I am cleaning out a database table without a primary key (I know, I know, what were they thinking?). I cannot add a primary key, because there is a duplicate in the column that would become the key. The duplicate value comes from one of two rows that are in all respects identical. I can't delete the row via a GUI (in this case MySQL Workbench, but I'm looking for a database agnostic approach) because it refuses to perform tasks on tables without primary keys (or at least a UQ NN column), and I cannot add a primary key, because there is a duplicate in the column that would become the key. The duplicate value comes from one...

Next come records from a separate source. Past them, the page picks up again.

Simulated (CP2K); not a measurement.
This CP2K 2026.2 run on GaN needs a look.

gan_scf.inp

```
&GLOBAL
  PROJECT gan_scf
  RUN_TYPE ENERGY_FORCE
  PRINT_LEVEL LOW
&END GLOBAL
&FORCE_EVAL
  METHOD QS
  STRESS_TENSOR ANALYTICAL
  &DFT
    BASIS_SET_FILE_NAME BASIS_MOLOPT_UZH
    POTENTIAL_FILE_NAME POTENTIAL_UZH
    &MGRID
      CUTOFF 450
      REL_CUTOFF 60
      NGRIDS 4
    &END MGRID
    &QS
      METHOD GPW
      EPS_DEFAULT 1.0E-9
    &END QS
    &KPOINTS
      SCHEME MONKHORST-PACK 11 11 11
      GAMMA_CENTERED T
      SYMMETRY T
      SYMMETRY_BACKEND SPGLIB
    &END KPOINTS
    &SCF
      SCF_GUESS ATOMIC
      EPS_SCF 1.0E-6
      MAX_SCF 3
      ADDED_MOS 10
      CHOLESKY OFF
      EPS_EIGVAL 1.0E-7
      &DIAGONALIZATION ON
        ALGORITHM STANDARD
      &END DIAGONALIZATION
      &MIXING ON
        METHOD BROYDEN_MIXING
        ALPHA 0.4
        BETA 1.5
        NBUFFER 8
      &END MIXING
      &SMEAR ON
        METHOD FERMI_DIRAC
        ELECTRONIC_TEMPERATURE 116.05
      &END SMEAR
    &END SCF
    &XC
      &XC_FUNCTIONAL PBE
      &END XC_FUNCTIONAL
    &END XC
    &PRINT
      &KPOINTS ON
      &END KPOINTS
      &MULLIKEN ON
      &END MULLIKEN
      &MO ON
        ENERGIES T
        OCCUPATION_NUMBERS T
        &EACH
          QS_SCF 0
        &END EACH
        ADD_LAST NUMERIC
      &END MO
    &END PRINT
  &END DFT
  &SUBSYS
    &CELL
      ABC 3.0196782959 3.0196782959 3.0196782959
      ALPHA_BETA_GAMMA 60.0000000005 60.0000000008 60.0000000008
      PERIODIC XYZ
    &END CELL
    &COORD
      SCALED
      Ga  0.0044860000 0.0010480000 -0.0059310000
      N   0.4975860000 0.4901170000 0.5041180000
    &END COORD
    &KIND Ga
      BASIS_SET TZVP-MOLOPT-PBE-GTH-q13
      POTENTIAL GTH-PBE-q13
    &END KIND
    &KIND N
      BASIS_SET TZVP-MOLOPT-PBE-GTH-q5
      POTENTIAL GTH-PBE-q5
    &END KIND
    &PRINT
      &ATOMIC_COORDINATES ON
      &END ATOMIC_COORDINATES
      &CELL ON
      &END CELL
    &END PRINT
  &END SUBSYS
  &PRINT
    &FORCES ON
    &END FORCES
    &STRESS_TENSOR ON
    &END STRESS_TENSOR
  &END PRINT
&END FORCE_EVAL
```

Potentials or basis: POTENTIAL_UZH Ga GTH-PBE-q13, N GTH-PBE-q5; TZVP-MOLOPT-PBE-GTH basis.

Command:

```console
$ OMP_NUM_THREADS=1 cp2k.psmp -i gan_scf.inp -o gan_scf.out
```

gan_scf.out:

How can I delete one of the twins?
SET ROWCOUNT 1
DELETE FROM [table] WHERE ....
SET ROWCOUNT 0
This will only delete one of the two identical rows
One option to solve your problem is to create a new table with the same schema, and then do:
INSERT INTO new_table (SELECT DISTINCT * FROM old_table)
and then just rename the tables.
You will of course need approximately the same amount of space as your table requires spare on your disk to do this!
It's not efficient, but it's incredibly simple.
Note that MySQL has its own extension of DELETE, which is DELETE ... LIMIT, which works in the usual way you'd expect from LIMIT: http://dev.mysql.com/doc/refman/5.0/en/delete.html
The MySQL-specific LIMIT row_count option to DELETE tells the server
the maximum number of rows to be deleted before control is returned to
the client. This can be used to ensure that a given DELETE statement
does not take too much time. You can simply repeat the DELETE
statement until the number of affected rows is less than the LIMIT
value.
Therefore, you could use DELETE FROM some_table WHERE x="y" AND foo="bar" LIMIT 1; note that there isn't a simple way to say "delete everything except one" - just keep checking whether you still have row duplicates.
delete top(1) works on Microsoft SQL Server (T-SQL).
This can be accomplished using a CTE and the ROW_NUMBER() function, as below:
/* Sample Data */
CREATE TABLE #dupes (ID INT, DWCreated DATETIME2(3))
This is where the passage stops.